In his fictional account of Queen Elizabeth II becoming addicted to reading, the masterful Alan Bennett describes the allure of the written word thusly:
…she felt about reading what some writers felt about writing: that it was impossible not to do it and that at this late stage of her life she had been chosen to read as others were chosen to write.
“The Uncommon Reader” is a jewel of a novella in which Bennett imagines the private life of the monarch behind the pomp and circumstance, away from the responsibilities and receptions. In this behind-the-curtain glimpse, we find Elizabeth estranging herself from her onerous role and secluding herself increasingly in books. But it’s not escapism for her as much as the unexpected unveiling of the many worlds of the head and the heart which writers have created both fictional and non-fictional versions.
In an endearing touch, Alan Bennett places a young gay man as the conduit for the Queen’s marvelous discovery of the joy of reading.
And back to Bennett’s point about the sense of calling—there is indeed pleasure that Elizabeth derives from her newly found passion but it is overlaid with a thirst or a need that can only be met as she sits quietly, book in hand, lost in the words.
I resonate with this sense of compulsion.
As an author, I felt compelled to write a memoir “August Farewell” and then a novel “Searching for Gilead” as a way to help make sense of my world that had been shattered by a series of tragedies. I had to write. I could do nothing else. And I wrote almost non-stop for eighteen months until both books were finished.

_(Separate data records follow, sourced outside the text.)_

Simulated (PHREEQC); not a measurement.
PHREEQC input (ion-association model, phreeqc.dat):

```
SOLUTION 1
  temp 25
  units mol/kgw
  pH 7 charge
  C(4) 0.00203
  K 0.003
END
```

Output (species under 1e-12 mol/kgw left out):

Now, I feel the same compulsion to read. It’s as if the intense writing period left me parched with an insatiable thirst that can only be slaked by immersing myself in other people’s writings.
What a joyful imperative to envelop ourselves in the brilliantly crafted stories of talented writers, like those of a certain Alan Bennett.
I commend “The Uncommon Reader” to those who create books and those who consume them.